Anxious Corporals by Alan Morrison (Smokestack Books)

One thing many of us love about small-press poetry is that unlike most textual production, it’s not written under the weather eye of capitalist power or for material gain. The same generally goes for non- or pre-professional academic writing, so there’s at least one area of commonality for the dissertation-poem, an infrequent fusion whose Western origins nonetheless stretch back at least to Aratus and Nicander.

As a dissertation, this book excerpts in detail from a small number of classic studies: David Lockwood’s The Blackcoated Worker (1958) on the culture and politics of clerks; Geoffrey Mortimer’s The Blight of Respectability (1897) on respectability and villadom; MacKenzie and Silver’s Angels in Marble (1968) on working class conservatives; Ken Worpole’s Dockers and Detectives (1983) on popular reading; and especially Richard Hoggart’s The Uses of Literacy (1957) on the effects of manufactured mass culture. 

What links them all is a loose thesis about the role of the humanities and social sciences among the British working class and lower middle class, focusing particularly on the success of Pelican books – cheap, authoritative non-fiction sold in Woolworths – in enabling them (us) to infiltrate the cultural preserves of the rich. The acquisition of such knowledge is premised to be a factor in a more progressive politics, not least through better resistance to the ‘unintelligent/ Margarine’ of ‘tabloids’ butter-/ Substitutes’ and other mass-media.    

Considered as poetry, the book starts with a great Howl-ish impetus, bewailing the ‘death throes of a culture’ replaced by ‘vast flatscreens as altarpieces of faith’:

          O this period of ectopic proletariat, common people
          Misplaced in multiples of patchwork overlaps from cash-
          Strapped and poverty-trapped working poor to tip-of-
          The-slagheap grasping aspiration […]

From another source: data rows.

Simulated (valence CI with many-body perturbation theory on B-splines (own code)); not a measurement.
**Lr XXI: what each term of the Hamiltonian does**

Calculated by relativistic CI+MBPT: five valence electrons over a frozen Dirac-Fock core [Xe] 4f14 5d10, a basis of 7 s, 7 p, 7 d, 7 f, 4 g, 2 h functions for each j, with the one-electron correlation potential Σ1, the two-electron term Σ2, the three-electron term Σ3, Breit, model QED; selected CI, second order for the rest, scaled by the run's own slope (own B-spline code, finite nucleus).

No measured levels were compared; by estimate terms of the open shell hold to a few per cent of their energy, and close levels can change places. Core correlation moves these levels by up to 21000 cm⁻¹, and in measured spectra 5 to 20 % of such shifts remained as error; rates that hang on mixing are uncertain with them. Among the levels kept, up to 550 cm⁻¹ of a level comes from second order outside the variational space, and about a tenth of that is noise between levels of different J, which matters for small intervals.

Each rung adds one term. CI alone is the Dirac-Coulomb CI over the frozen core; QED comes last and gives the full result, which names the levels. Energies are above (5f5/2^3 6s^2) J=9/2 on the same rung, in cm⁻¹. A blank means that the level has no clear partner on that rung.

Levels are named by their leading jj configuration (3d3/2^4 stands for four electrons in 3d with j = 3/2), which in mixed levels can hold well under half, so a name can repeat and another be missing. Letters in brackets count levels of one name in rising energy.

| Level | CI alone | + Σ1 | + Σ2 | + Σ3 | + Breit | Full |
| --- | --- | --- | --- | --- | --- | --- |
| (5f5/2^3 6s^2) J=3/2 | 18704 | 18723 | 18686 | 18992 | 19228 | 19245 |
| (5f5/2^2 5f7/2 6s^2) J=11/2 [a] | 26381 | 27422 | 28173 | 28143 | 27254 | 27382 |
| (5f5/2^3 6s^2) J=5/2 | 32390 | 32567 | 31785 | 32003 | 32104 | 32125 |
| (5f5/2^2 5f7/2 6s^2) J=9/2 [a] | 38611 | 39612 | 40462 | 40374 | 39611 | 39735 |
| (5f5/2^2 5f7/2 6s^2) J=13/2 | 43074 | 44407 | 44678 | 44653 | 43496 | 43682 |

Subsequently it modulates to a mélange of quotation, opinion, skilful précis and generalising description, all spiced with the constantly arresting phrasing (‘stepladders of pipedreams’, &c.) that’s one of the book’s principal pleasures. The layout mimics the didactic epics of its genre’s origins: twenty-five stanza-less Roman-numeralled ‘books’. Line-ends are at page-width limits, and there’s little attention to prosody.

As a genre-mix, a number of distinctive characteristics are evident. The lack of titling, paragraphs and even full stops make its chains of argument significantly harder to follow, an unusual approach for a politically engaged work. The semi-colons and ellipses give a provisional feel to its statements. The absence of referencing means the extensive quoting is troublesome to verify. Repetitions in phrasing and aperçu (‘Hemingway’s ‘iceberg’’ sensibility; Hoggart as Hogarth…) suggest line-level inattentiveness at final edit, adding to the impression of urgency or hurry. The thin bibliography reflects its constricted scope: readers looking for pointers towards contextual perspectives (Bourdieu? Williams? Hall? Home?) or towards more in-depth analyses accounting for regionalism, gender, imperialism, technology or workers’ reading ‘against the grain’ (extracting pleasure from popular entertainments while remaining sceptical about their ideology) must find them elsewhere.

The book ends by noting the reappearance of the Pelican brand and by hoping for a new ‘aspiring readership’. For all its difficulties, the importance and interest of its topic alone should recommend it, even if ultimately it only sends you back to (re-)reading its sources. On the other hand, it might inspire you towards the OU, the WEA, FutureLearn, a New Pelican, or other good small-press stuff from the brilliantly radical Smokestack.